Monday, January 14, 2013

Seduction of The Innocent by Max Allan Collins


So Doctor Fredric Wertham finally gets his.

Max Allan Collins’ sleek new novel Seduction of The Innocent takes us back to the days when Wertham and the United States Congress were trying to win public approval by insisting that certain suspense and horror comic books were actually training manuals for all sorts of violence and perversion.  Did Batman and Robin sleep in the same bed?

Werthman was an allegedly respectable psychiatrist whose book Seduction of The Innocent won him fame and most likely moderate fortune. He appears in Collins' novel as Dr. Werner Frederick, a lightweight egotist lusting for celebrity.

I suppose that this is my favorite of the Jack and Maggie Starr adventures because of the theme. I was just old enough to buy EC comics on the news stands and I have a dim memory of them suddenly disappearing from the store where I bought comics and science fiction magazines.  The Starr family is involved in Dr. Frederick's campaign because their distribution company is about to purchase one of the offending comic book companies from a  turbulent man named Bob Price.

For me Price is the most memorable character in the novel. He is determined to testify--as a volunteer no less--before the Senate Committee despite Jack, Maggie, his business partner and anybody else who has ever had contact with him begging him not to. You find yourself begging him not to along with everybody else. He's about to commit business suicide but nobody can stop him. He will bluster and rant his way into buffoonery or worse. I could see the late Jack Carson playing him beautifully.
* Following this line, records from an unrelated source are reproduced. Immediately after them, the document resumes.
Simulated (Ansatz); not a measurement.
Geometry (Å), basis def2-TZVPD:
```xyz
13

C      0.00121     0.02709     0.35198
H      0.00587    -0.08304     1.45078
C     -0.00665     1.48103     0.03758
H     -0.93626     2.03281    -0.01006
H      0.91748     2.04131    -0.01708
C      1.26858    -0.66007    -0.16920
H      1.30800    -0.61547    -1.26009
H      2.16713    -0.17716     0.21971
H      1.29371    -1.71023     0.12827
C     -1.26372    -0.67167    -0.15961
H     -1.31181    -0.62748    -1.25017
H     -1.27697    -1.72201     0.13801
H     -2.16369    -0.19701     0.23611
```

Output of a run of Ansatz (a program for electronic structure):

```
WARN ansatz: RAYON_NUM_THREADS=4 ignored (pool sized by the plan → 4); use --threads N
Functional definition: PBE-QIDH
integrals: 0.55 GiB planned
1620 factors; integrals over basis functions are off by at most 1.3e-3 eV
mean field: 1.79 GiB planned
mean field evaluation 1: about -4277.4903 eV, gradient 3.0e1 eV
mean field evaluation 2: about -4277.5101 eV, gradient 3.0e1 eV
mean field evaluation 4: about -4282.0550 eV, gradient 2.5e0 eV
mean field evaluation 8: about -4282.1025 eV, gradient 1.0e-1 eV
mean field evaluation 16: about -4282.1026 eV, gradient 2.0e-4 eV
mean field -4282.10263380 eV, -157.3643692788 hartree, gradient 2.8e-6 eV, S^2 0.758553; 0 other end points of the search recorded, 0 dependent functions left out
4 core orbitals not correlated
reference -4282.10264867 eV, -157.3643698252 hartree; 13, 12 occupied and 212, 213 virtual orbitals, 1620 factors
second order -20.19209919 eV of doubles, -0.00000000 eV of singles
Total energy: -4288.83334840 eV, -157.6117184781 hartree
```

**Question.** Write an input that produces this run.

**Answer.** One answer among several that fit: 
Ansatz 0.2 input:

Meanwhile Jack Starr, being among other things a private detective, begins to do a background check on Frederick hoping to come up with a way to diminish his power. A particularly clever turn as things turn out.

As usual, Collins is spot on in bringing back the Fifties, especially the Fifties of New York and some of its tonier spots and characters. He has a lot of fun with the personalities and the shows and the obsessions of the era. 

There's a particularly suspenseful scene early on in a chi chi restaurant where a celebrity (just ask him) holds forth with a microphone as he interviews other celebrities in his private booth.  He traps Maggie into an ugly interrogation. The scene works well as drama but also as a satire on early TV--you think reality shows are cheap to produce; stash some yo-yo in a restaurant booth with a microphone and have him fill a half hour.  The change in your pocket will pay the freight.

But the thrust of the novel is how corrupt the entire investigation into comic books was.  From a clownish shrink to grandstanding Senators to a national press eager to play scolding minister. Collins mixes this with a really tight fair-clue mystery, a private detective story (is there just a bit of Shell Scott in Jack Starr?) and the kind of superior storytelling that mark every Collins book. 

A final note on the interior illustrations by Terry Beatty. These capture the mood and era of the novel perfectly. Beatty is among the very best illustrators of our time and his homage to the original EC drawings is magnificent.

Five stars for the Starrs.


Carolyn Hart said...

As always Max Allan Collins hits the right note. He is a wonderful writer and this book sounds fabulous. Thanks, Ed, for reviewing it. Carolyn Hart

Mathew Paust said...

That cover alone will stay with me awhile.

Prashant C. Trikannad said...

I found Wertham's argument against the EC brand of horror comics questionable and I hope to read Collins' book for a fresh perspective on the issue. It's certainly a novel idea to base your new mystery around the war on comic-books.